Is it time to rethink exploration in reinforcement learning to be about more than just finding the best policy for the immediate task at hand?

@balloch and I say yes: https://arxiv.org/abs/2210.06168

@rockt and Greffenstette say yes: https://arxiv.org/abs/2211.07819

The Role of Exploration for Task Transfer in Reinforcement Learning

The exploration--exploitation trade-off in reinforcement learning (RL) is a well-known and much-studied problem that balances greedy action selection with novel experience, and the study of exploration methods is usually only considered in the context of learning the optimal policy for a single learning task. However, in the context of online task transfer, where there is a change to the task during online operation, we hypothesize that exploration strategies that anticipate the need to adapt to future tasks can have a pronounced impact on the efficiency of transfer. As such, we re-examine the exploration--exploitation trade-off in the context of transfer learning. In this work, we review reinforcement learning exploration methods, define a taxonomy with which to organize them, analyze these methods' differences in the context of task transfer, and suggest avenues for future investigation.

arXiv.org
There aren’t many research groups that I feel operate on the same wavelength as my team. I’m not usually worried about scoops. But @rockt and Greffenstette… sometimes I wonder if they have a spy in my lab.
@Riedl @rockt Their paper is 29 pages long... so got the upper hand 😂 . Anyway, there is so much more than better exploration that is needed 😉 😆
@Riedl that's a nice compliment to get! We should also add a citation to that paper. Thanks for sharing!
@rockt I see that you didn’t address the question of whether you have a spy in my lab. Anyway, I always enjoy reading your papers. Keep up the great work
@Riedl okay you got us. @rajammanabrolu was an inside agent, but now we are steering the lab in pitch black @dark ;)

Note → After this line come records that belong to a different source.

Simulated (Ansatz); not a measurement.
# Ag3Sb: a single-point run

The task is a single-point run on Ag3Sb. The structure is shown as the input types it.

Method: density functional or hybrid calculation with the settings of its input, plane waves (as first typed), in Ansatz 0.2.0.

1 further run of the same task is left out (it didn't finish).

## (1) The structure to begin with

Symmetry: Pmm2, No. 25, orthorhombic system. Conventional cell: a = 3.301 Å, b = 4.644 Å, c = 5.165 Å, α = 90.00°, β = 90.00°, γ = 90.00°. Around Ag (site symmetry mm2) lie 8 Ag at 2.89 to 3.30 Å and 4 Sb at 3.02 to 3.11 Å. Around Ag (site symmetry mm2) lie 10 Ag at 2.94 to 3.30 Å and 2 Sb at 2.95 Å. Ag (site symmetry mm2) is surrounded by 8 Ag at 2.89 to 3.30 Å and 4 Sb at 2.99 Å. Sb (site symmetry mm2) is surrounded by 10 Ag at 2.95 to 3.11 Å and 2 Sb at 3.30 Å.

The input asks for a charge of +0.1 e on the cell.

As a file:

@Riedl @balloch @rockt the bandit literature has been studying exploration for a while. A lot of theoretical work, many interesting algorithms and results. They don't phrase it in terms of A(G)I or even x-task adaptation, afaik, but it's the same focus. AFAIK, it very much remains an open problem.

@hal and John Langford can probably say much more.

It's interesting to think how style and goals impact framing and word choices across these somewhat different, but also similar research cliques

@yoavartzi @balloch @rockt @Halo
Our hypotheses are tightly scoped, as I don’t spend much time thinking about AGI.

Will look into bandits, thanks for the pointer!